Activists plan a day of civil disobedience in Egypt on Saturday to mark the first anniversary since they toppled Hosni Mubarak but left an increasingly unpopular but defiant military in charge.
The call for strikes in universities and workplaces comes after a series of protests pressuring the military to transfer power immediately to civilians, rather than wait for planned presidential elections later this year.
The military, headed by Mubarak's long-time defence minister Field Marshal Hussein Tantawi, has said it will deploy additional troops across the country in response to the calls for a day of disobedience.
On Friday, thousands of protesters snaked through Cairo's streets to bypass military cordons and reach the defence ministry, chanting "Down with military rule!"
In a statement read out on state television late on Friday, the Supreme Council of the Armed Forces (SCAF) said it would not bow to threats or plots against the state.
"We will never yield to threats, and we will never give in to pressure," the SCAF said.
"We tell you quite frankly that our dear Egypt faces plans aimed at striking at the heart of our revolution.

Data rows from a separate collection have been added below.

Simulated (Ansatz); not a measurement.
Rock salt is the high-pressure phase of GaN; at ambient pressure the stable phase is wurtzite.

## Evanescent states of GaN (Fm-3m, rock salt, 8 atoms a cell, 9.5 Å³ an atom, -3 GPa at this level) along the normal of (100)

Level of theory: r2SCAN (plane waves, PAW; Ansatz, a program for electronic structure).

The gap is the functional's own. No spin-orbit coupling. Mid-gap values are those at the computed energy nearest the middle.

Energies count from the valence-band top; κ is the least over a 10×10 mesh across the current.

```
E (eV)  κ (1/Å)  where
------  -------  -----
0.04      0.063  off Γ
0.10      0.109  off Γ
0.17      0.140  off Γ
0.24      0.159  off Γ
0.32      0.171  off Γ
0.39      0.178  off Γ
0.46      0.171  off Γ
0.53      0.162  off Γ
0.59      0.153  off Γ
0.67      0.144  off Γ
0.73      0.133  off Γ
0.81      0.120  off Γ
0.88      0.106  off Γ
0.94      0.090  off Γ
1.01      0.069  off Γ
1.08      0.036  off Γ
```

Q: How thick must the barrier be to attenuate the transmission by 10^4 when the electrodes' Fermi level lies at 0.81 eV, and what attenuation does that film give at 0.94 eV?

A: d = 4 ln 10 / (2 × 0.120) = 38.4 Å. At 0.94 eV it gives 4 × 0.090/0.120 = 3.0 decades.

"We are facing plots against the nation aiming to undermine the institutions of the Egyptian state, and to topple the state itself so that chaos reigns."
The military, which has brutally quashed several protests in the past year, has played off the abundant suspicion in Egypt of foreign conspiracies.
Students in several universities have called for strikes for Saturday, with secular youth groups which spearheaded the revolt against Mubarak also taking part.
Tareq al-Khouly, an organiser of the April 6 youth group, said the plan was for a one-day strike which could be extended.
In a joint statement on Friday, the groups urged Egyptians "to support these strikes in order to end the unjust rule and build a nation in which justice, freedom and dignity prevail."
The call for strikes and protests has divided the country's political forces, with the Muslim Brotherhood -- the big winner in recent parliamentary elections -- coming out against it.
Many Egyptians complain that the economy has been battered by the lack of security and deadly violence in the wake of the 18-day revolt that forced Mubarak to resign on February 11 last year.
Protests against the military, idolised immediately after the revolt for not siding with Mubarak, have heightened fears among many that the Arab world's most populous nation could veer towards chaos, as the military itself warns.
On Friday the SCAF said the nation was at "the most dangerous turning point on our road to liberty, democracy and social justice."
Young activists who spearheaded the revolt against Mubarak believe the generals will try to exercise power through a pliant civilian government after presidential elections later this year.
The activists say the military should hand power to parliament, elected over three rounds in November and December, or to a civilian council ahead of presidential elections set to take place before the end of June.
The SCAF statement said it was determined to transfer power to an elected civilian body.
"We have kept the first promise and returned legislative power to the people's assembly," it said, adding that the parliamentary election took place in an atmosphere of "liberty and integrity."
"Presidential power will pass to the president of the republic after the election ending the period of transition, and your faithful army will revert to its original role," the military statement said.